A young woman using voice recognition software on a smartphone.
Luis Alvarez | DigitalVision | Getty Images
Speechmatics, which is based in Cambridge, England, said Tuesday that its system had an overall accuracy rate of 83% for African American voices.
That’s higher than Microsoft (73%), Amazon (69%), Google (69%), IBM (62%) and Apple (55%), according to research published by Stanford University in 2020 which compared results from major tech companies on how accurately their speech recognition programs understood African Americans.
Systems from Amazon, IBM, Google, Microsoft and Apple made nearly twice as many errors when interpreting words spoken by African Americans than white people, according to researchers at Stanford.
Speechmatics says its system misidentified words from Black voices 17% of the time, versus 31% for Google and Amazon.

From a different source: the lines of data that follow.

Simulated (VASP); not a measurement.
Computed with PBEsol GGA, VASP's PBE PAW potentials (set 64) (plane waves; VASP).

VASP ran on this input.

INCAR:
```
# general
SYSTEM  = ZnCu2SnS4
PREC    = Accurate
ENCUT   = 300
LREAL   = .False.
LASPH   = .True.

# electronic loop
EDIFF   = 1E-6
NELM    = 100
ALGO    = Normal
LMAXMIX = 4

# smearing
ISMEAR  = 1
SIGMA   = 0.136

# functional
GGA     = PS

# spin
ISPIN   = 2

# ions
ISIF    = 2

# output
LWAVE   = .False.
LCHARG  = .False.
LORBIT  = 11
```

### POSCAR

“It’s critical to study and improve fairness in speech-to-text systems given the potential for disparate harm to individuals through downstream sectors ranging from healthcare to criminal justice,” said Allison Koenecke, lead author of the Stanford study.
Voice recognition tech has rapidly become embedded in everyday life, thanks to the prevalence of virtual assistants on smart devices like phones and speakers.
Apple pioneered the use of voice-activated software on mobile devices with its digital assistant Siri, while Amazon was one of the first to bring speech recognition to the home with its Echo speakers and Alexa assistant.
Researchers have become increasingly concerned about bias in the algorithms powering these speech recognition services. Specifically, experts say many voice recognition programs are trained on limited sets of data, making them less effective.
While speech recognition applications have little trouble transcribing, a white, male, East Coast news presenter, “they don’t have the same level of accuracy” with underrepresented voices, according to Will Williams, Speechmatics’ vice president of machine learning.
“As with all these things, it’s about the quality of data in the training sets,” Stephanie Hare, an AI ethics researcher, told CNBC. “There has been racial bias, gender bias, and regional accent bias in speech recognition technology for a long time.”
“This technology does not work the same for everyone, yet,” Hare added. “It could, eventually, with refinement.”
Speechmatics says it trained its artificial intelligence with unlabeled data from social media and podcasts to help it learn different aspects of speech including accent, language and intonation.
“We can soak it up almost in the same way that a child does,” Williams told CNBC.
The firm said its technology is trained on 1.1 million hours of audio.
Speechmatics called the development a “breakthrough” and said it hopes other tech companies become more transparent about efforts to reduce bias in AI.
“It would be good if people were open-sourcing test sets that let you evaluate how well you’re doing on this front,” Williams said. “Part of the problem has been that progress on certain demographics has been hidden.”
Tech giants have been ramping up their investments in speech recognition lately, with Microsoft agreeing to acquire software firm Nuance Communications for $16 billion in April.